Hinako’s best friend, Miko, tries hard to cut through the survivor’s guilt and depression Hinako has. Miko feels responsible for the the death of Hinako’s family. Miko is a kitsune, chained long ago to the area and forced to live with humans for so long that she grows to like them instead of wanting to eat them as yokai do. She becomes a guardian deity. Her failure to prevent Hinako’s tragedy weighs on her, and she does all she can to ease Hinako’s despair and protect her from other yokai, yokai like Shiori. Hinako has a scent that draws yokai to her, stoking their hunger for her. This keeps Miko and Shiori busy protecting her.

The story represents Hinako’s despair using undersea effects. Hinako feels as if a part of herself remains out at sea, with her family during the accident. She feels like she’s drowning in a dark sea, drifting alone. Miko’s over-the-top bubbliness sometimes offers a bit of light for Hinako to surface again, but Hinako never fully frees herself from her despair. It becomes a little easier after Shiori promises to kill and eat her, but Hinako rarely shakes her depression for long. She succeeds for short intervals after Shiori convinces her happiness would bring her closer to being eaten. Happiness and smiles are needed for Hinako to reach the height of her flavor, so to speak. It’s all a ruse to try to get Hinako to live, to be the little girl Shiori had met years before.
Miko and Shiori act as foils for each other. Miko, at first, believes Shiori is serious about eating Hinako and vows to stop her. At once point they fight with each other. Hinako’s scent almost drives Miko to eat her at one point. Despite Shiori’s promise, Hinako would’ve been glad to have Miko end her suffering. But Miko manages to stop herself by tearing off one of her own tails. Shiori doesn’t understand Miko going to such lengths. Miko had lived with humans for centuries and had largely tamed her yokai hunger. Shiori has only begun to live with humans thanks to Hinako. They enter a truce for the Hinako’s sake, and the truce slowly becomes a sort of friendship. Miko tries to explain humans to Shiori and the need to communicate. Shiori doesn’t understand how to begin talking with Hinako. The difficulty of it makes her believe communication isn’t valuable. In the end, Shiori renews a promise to eat Hinako, but she doesn’t promise when. Miko observes how much the promise hurts Shiori.
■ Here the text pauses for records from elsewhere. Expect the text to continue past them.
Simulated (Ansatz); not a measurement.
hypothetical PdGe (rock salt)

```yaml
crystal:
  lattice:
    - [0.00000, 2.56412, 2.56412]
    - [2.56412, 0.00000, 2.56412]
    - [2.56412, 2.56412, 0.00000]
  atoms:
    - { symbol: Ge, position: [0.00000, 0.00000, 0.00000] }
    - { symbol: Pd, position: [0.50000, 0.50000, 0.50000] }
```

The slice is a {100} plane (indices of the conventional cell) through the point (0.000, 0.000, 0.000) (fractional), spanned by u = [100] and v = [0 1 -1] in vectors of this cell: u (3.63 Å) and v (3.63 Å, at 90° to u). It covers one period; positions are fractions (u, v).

The story injects lighter-hearted scenes, particularly when Miko is involved, to balance the serious scenes. This contrast punctuates the psychological horror. Many horror stories make the mistaken of not introducing levity. Levity and rest periods of normalcy makes the horror elements more terrible through the contrast. From a visual standpoint, silly simplified “cards” like this one emphasizes the scenes lavished with frames, colors, and composition.
This Monster Wants to Eat Me is a dark story. Hinako’s despair, suspended between the desire to die but not doing the deed herself, speaks to the experiences many face. Women are more likely than men to hang in this limbo than men. Men more often give in to the despair and end themselves. The story examines the helplessness people can feel when seeing a loved one suffer as Hinako does. Miko and Shiori both struggle with this helplessness. Miko tries to pull Hinako into life through everyday joys like sweets and fun. Shiori enables Hinako’s despair with her promise to kill and eat her. That enablement pulls Hinako a little more to the surface than Miko’s efforts, but that enablement doesn’t heal the depression Hinako feels. Only after Shiori and Miko combine their efforts does Hinako start to emerge from the depths. Hinako comes to understand that Shiori and Miko are trying their best to save her. Shiori explains she only wants Hinako to be happy, and in the final episode Hinako decides to give up on her wish to die.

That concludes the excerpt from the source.